This tutorial shows steps of how you can do One-Way ANOVA in SPSS. One-way ANOVA compares the means of two or more independent groups to determine whether the means are significantly different.
We are going to test whether students of different programs (i.e., vocation, general, and academic) differ in writing scores. Thus, in this example, there are 3 categories. This dataset has been used in some other tutorials online (See UCLA website and another website). You can download the SPSS sav file here.
(Note that: One-way ANOVA can be used to test two categories as well. When there are only two categories, you can either use one-way ANOVA or independent sample t-test.)

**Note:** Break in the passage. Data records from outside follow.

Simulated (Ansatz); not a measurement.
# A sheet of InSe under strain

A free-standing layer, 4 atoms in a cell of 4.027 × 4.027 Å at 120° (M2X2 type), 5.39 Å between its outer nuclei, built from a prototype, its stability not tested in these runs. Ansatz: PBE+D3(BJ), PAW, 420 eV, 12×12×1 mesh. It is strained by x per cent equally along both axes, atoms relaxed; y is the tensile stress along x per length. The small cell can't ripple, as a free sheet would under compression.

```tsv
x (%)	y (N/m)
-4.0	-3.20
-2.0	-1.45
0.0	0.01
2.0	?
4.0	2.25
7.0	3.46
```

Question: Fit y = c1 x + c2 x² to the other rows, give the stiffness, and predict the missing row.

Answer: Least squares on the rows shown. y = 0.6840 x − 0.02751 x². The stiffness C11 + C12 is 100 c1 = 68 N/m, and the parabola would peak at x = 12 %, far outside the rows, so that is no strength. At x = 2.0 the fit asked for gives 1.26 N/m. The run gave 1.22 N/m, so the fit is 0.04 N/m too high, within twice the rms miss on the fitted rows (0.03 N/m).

Steps of One-Way ANOVA in SPSS
Step 1: Click “One-Way ANOVA”
Click “Analyze”, then “Compare Means”, then “One-Way ANOVA”
Step 2: Drag variables
Drag “prog_numeric” as Factor and “Write” as “Dependent List.”
Step 3: Click “Descriptive”
We want to see the means of these 3 categories, thus we click “Descriptive.”
Step 4: Interpret the output
The following are the null and alternative hypotheses for one-way ANOVA.
- Null Hypothesis: Mean_vocation = Mean_general = Mean_academic
- Alternative Hypothesis: At least one pair of Mean_vocation, Mean_general, and Mean_academic is not equal.
After clicking OK in step 3, you will see the following output. We can see that the means for vocation is 46.76, for general is 51.33, and for academic is 56.26. The F(2, 197) = 21.28, p < 0.001. Thus we reject the null hypothesis and conclude that at least one pair of Mean_vocation, Mean_general, and Mean_academic is not equal.
However, we do not know which pair is unequal based on the output shown above. In order to know that, we need to do a post hoc test.
Step 5: Post hoc test for One-Way ANOVA
Click “Post Hoc” then “Tukey.” We are going to do a Tukey test to see which pair is significantly different.
The following is the output of the Tukey post hoc test. We can see that all pairs have a p-value that is smaller than 0.05. Thus, all pairs are significant. That means all 3 categories are significantly different from one another.